I am deeply disappointed that the Democratic leadership has chosen to bring up H.R. 1700, the COPS Improvement Act of 2007, under suspension. While the Committee on Judiciary reported the bill out without objection, I am concerned that the hundreds of Members not on the committee will not have any opportunity to offer any improvements to the bill.
Had I been allowed the opportunity, I would have introduced an amendment to more fairly allot grants by State. According to last year's funding statistics, small States received a disproportionate amount of funds. In fact, in some cases small States have received more funds than States more than five times their population. For instance, Alabama gets more assistance than California.My home State, New Jersey, a densely populated State nestled between the major metropolitan centers of New York City and Philadelphia and also home to a heavily trafficked drug corridor and its own inner-cities, receives less than 2 percent of all grants.

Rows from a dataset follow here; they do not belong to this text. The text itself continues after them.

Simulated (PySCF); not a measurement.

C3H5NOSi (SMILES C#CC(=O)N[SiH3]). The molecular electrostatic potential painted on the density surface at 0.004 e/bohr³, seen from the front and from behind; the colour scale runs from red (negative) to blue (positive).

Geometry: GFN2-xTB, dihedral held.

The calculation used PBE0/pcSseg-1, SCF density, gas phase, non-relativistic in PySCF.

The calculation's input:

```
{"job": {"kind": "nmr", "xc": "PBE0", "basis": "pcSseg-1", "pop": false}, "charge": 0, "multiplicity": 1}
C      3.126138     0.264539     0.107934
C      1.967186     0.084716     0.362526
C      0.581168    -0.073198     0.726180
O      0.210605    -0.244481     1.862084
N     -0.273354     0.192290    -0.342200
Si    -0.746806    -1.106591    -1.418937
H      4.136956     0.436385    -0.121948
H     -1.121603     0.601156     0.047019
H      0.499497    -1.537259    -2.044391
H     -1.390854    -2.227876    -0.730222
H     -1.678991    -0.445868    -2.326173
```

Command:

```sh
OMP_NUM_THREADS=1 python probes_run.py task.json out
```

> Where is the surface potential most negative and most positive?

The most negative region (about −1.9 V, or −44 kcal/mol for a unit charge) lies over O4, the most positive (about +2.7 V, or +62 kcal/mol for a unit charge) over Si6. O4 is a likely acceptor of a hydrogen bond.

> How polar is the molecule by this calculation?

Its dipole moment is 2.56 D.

As if this imbalance weren't bad enough, the Office Management and Budget's Program Assessment Rating Tool (PART) graded COPS as ``not performing: results not demonstrated.'' The bill authorizes $1.15 billion for this program next fiscal year and another $4.6 billion over the next 4 years. With so much taxpayer money at stake, and so few positive results demonstrated, why is the House missing this opportunity to fully consider how we might improve a program that is failing despite its good intentions?
The people of New Jersey watch a disproportionate share of their Federal taxes go to Washington to carry out this unproven program in other States. And for these reasons, I regret that I simply could not support this bill on the floor today.
This may be the best speech Garrett has ever given articulating his reasons for voting against a Bill. I have three thoughts on it:
1. With Garrett's recent history of misrepresenting the truth and making up sources on the House Floor, I'll have to fact check it, which I won't be able to do for a day or two. I'm not saying he's not telling it like it is, I'm just saying we can't take his arguments at face value.2. If reforming the system was needed, and considering what Congress did to meth prevention funding it probably needs reform, why didn't Garrett push for these changes before he fell from 144 to 411 in influence over the last two years? When 92% of Congress liked this Bill, what hope does he now have of being heard? What other initiatives wasn't he pro-actively trying to fix on which he now must take a hopelessly defensive stance?
3. If this Bill really is such a raw deal for NJ, then why did the rest of the Delegation vote for it?